Summerwind: A Haunting Legacy in Ruins
In the annals of American ghostlore, few names hold such allure.
In the furthest North Woods of Wisconsin, at the edge of the Michigan wilderness, roads run through vast evergreen forests bordering clear blue lakes.
Hidden in the shadows of the towering cedars and firs of this tranquil Land O'Lakes setting, however, is one of America's most notoriously haunted places: the ruins of the fabled mansion known as Summerwind.
Locals still call it the Lamont Mansion, but it's hardly a mansion anymore. In the 1980s fire destroyed all but two chimneys and a few broken walkways of this once magnificent home on West Bay Lake. Still, the destruction of the building has done little to kill the ghost stories.
A Shadowed History
The history of Summerwind is as sparse as its physical remains. According to word of mouth accounts, the mysterious structure was erected in the earliest days of the 20th Century to serve as a fishing lodge for sportsmen traveling to West Bay Lake. It became known as the Lamont Mansion in 1916, when Robert Patterson Lamont purchased the lodge and remodeled it, allegedly hiring the Chicago architectural firm of Tallmadge and Watson to design the renovations.
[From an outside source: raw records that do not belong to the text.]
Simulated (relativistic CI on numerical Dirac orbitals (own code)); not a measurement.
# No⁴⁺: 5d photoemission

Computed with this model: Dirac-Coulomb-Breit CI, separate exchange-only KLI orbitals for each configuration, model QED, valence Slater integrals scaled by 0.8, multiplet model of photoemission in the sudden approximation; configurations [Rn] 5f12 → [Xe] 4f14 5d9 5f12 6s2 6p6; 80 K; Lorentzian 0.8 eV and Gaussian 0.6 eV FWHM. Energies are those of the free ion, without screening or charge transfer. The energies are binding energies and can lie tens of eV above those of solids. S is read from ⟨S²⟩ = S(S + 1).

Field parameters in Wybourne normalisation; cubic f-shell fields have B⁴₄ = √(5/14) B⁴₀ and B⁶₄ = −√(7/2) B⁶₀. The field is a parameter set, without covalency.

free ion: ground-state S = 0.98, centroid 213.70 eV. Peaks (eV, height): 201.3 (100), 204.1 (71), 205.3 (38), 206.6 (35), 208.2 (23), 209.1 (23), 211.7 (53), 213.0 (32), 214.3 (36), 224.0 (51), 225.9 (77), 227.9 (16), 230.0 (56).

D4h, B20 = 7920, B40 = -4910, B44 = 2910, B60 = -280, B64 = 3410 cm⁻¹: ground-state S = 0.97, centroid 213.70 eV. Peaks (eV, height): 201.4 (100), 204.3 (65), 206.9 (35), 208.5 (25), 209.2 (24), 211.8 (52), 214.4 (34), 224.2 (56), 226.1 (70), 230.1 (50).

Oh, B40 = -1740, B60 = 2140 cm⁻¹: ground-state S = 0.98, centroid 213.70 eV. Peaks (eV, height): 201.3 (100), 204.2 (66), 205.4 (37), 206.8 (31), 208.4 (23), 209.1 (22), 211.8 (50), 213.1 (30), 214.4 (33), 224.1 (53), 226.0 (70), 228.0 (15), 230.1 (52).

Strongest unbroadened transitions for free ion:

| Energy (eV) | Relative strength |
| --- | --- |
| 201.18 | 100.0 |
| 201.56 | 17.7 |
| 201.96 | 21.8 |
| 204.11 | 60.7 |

Patterson moved his family into the newly refurbished home around 1918, and it was at this time that the shadowy history of the house really begins.
Stories began to circulate that the house was "not quite right." Bizarrely, during the reconstruction there were reports that the dimensions of the rooms of the house would change size from day to day, and experiences of footsteps, shadow figures, noises and other phenomena plagued the family.
Events escalated until one night when the family was dining and Patterson fired a pistol at a ghost, leaving bullet holes in a door.
According to most accounts, this event was the last straw, causing the Pattersons to flee and never return.
The next owners suffered similar experiences.
Arnold and Ginger Hinshaw were so tormented by the hauntings that Arnold reportedly suffered a nervous breakdown and Ginger attempted to take her own life.
The Carver Effect
It was Ginger's father, Raymond Bober, who formulated a lasting theory about the haunting of Summerwind. In fact, it was Bober who christened the old Lamont Mansion with its infamous, romantic new name. Bober claimed that he, too, had experienced the mysterious changing rooms while he attempted to do work on the house, and he claimed that this was what caused him to abandon the property.
In 1979, Bober published a curious book called The Carver Effect: A Paranormal Experience, in which he theorized that Summerwind was haunted by an 18th Century explorer named Jonathan Carver, but the publication of the book did little to convince locals, who became suspicious that Bober had invented the stories of the house's haunting as a money-making scheme, especially coming as the book did on the heels of the staggering, sensational "Amityville Horror" case's publicity.
With few believers in Bober's tales, stories of Summerwind might have passed into oblivion. In 1980, however, Life magazine published a photo essay on "Terrifying Tales of Nine Haunted Houses."
Among the homes featured was Summerwind.
The End of Summerwind
In 1985, Summerwind had become a thorn in the side of local officials, as the building had become a staging area for local thieves and vandals. Plans to raze the house were discussed, but it was fire that destroyed Summerwind.
On June 19, 1988, a bolt of lightning struck the legendary mansion, waking neighbors nearby. The ensuing fire brought Summerwind to the ground.
(Above, the ruins of Summerwind. Milwaukee Journal Sentinal)
Today, Summerwind is quickly fading from memory as one of "America's Most Haunted Houses." The lack of many standing remains, the remoteness of the area and the "private property" status of the land have combined to make the trip to Summerwind a rare pilgrimage for ghost hunters, despite the place's notoriety.
Though it has little company, the stories of Summerwind remain, and some still tell of a woman in white seen among the ruins, the lingering smell of fire, the murmuring of disembodied voices, and other reportedly paranormal phenomena.